But the Dungiven manager wasn’t impressed. Davy got the curly finger. As he trudged off the pitch, he was visibly dejected. The manager move to console him.


“Never worry Davy,” he said.


“I’ve seen thon boy destroy good footballers.”

Blame shifting: On the tenth anniversary of Jim McGuinness taking charge of Donegal, Eamon McGee shifted blame for the apocalypse on to others.


"Jim McGuinness didn't ruin the game. A lot of shite coaches tried to copy and paste what he was about,” said McGee.

Funny story: Amid the post-match celebrations after Tyrone’s win over Kerry, I spied what I thought was a beautiful scene. In the Monday’s paper, I’d written about it: “Conor McKenna is nabbed for a photo. A Tyrone father, a Kerry mother and a child drawn to the maternal line of thinking, sitting up on the barriers in his green-and-gold. McKenna’s jersey is handed over. The cub has a sudden change of heart. His new hero disappears and the smile he leaves behind him is not the smile of a Kerry fan any more. His father’s smile? Bigger than Dooher’s.”


Turns out the wife was an Armagh woman wearing a Kerry jersey. Classic GAA behaviour.

Team-building: You could go for Tyrone’s night out after the hammering in Killarney, but there was also a quick tale from Derry minors on their way to All-Ireland glory. One night, Calum Downey and Dan Higgins were injured and watching training. They asked kitman Colm McGuigan if they could pull the kit van around to the back pitch and sit in it to take shelter from the rain. They proceeded to get it bogged in the back field. By the time their team-mates got it pushed out, they were brown from head to toe and almost ready for school in the morning.

Oisin McConville Part One: Mickey Harte on BBC: “I don’t believe a man should have to win his own ball. When it’s yours, you have it, why should you have to win it?”


Oisin McConville back to him: “The only thing about it, Mickey, if you were still in charge, they wouldn’t have kicked it in to him in the first place.”

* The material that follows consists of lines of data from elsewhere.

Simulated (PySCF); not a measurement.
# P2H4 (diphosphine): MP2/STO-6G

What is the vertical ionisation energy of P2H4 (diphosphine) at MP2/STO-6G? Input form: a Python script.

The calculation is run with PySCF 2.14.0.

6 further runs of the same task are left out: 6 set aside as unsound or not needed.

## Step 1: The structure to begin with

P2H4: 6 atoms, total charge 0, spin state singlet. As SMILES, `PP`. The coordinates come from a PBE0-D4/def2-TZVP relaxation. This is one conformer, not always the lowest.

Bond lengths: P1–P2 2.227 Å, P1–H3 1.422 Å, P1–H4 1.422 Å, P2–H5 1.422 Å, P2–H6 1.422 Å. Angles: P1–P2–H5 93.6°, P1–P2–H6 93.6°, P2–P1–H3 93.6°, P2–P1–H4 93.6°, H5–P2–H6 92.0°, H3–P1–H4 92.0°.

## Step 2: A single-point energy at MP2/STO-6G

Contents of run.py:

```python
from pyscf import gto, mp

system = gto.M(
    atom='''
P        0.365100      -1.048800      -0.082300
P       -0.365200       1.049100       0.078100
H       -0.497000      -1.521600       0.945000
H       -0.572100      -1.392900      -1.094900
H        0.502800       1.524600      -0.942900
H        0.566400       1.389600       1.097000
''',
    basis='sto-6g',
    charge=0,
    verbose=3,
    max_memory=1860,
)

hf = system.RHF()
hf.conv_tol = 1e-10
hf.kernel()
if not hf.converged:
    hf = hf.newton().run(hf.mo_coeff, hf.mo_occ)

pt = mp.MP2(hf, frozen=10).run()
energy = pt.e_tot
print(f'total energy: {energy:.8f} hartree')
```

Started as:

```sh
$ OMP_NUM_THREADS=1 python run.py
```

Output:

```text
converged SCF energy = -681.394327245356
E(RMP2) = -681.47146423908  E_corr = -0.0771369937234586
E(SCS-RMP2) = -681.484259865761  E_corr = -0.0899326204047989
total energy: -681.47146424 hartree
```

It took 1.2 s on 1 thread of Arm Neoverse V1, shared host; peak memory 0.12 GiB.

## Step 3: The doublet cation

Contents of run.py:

Oisin McConville Part Two: Taking exception to Paul Flynn on the Second Captains podcast, McConville goes full south Armagh. “Anti-Dublin bias is the biggest load of bollocks. Pure, total and utter dung.”

Read the room, man: Donal Óg Cusack complaining on The Sunday Game that inter-county teams shouldn’t be playing four weeks in a row, that the inter-county season is "gone too short" and should be stretched back out again to avoid harming the ‘promotion’ of the games. Apart from the split season being an absolute necessity, one of the greatest promotions of GAA is having the superstars playing for their clubs as often as possible, so that youngsters could know them personally. That's a better weapon than TV.

Feed: It takes nearly three hours to get from south Derry to Gaoth Dobhair. Neil McGee had promised food. Being an athlete in his prime, I was expecting salad and quinoa. Never so glad to see a lorryload of bacon, sausage and beans in my life.

Class: The way Monaghan and their opponents Down conducted themselves after Brendan Óg Ó Dufaigh’s tragic death. The county U20 captain’s life was cut cruelly short hours after an Ulster semi-final win over Donegal. When the Ulster final was played two weeks later, Monaghan threw everything they had at it. Down did the same. In the end the Mournemen won after extra-time. Conor Laverty instantly cooled his players’ natural inclination to celebrate, and the young Down men commiserated with their opponents instead. Brendan Óg’s father had spoken with such class and composure on TG4 at half-time, telling how his son would have been delighted that Ronan Grimes was captaining Monaghan. When Down’s Ruairi O’Hare spoke after the game, he told of his own tragedy at losing friend Niall Laverty two years earlier, and how he sympathised. Young men who carried themselves superbly, honouring Brendan Óg Ó Dufaigh in the best way.

More class: Michael Murphy was given man of the match by TG4 for Donegal’s league game against Tyrone. He turned around and gave the award to Bradas O’Donnell, who was on camera duty for TG4 and whose brother and esteemed local photographer Michael ‘Jack’ had recently passed away. ‘That one was for Michael’.

The impressionist who never gets boring: Conor Moore. An incredible range of voices.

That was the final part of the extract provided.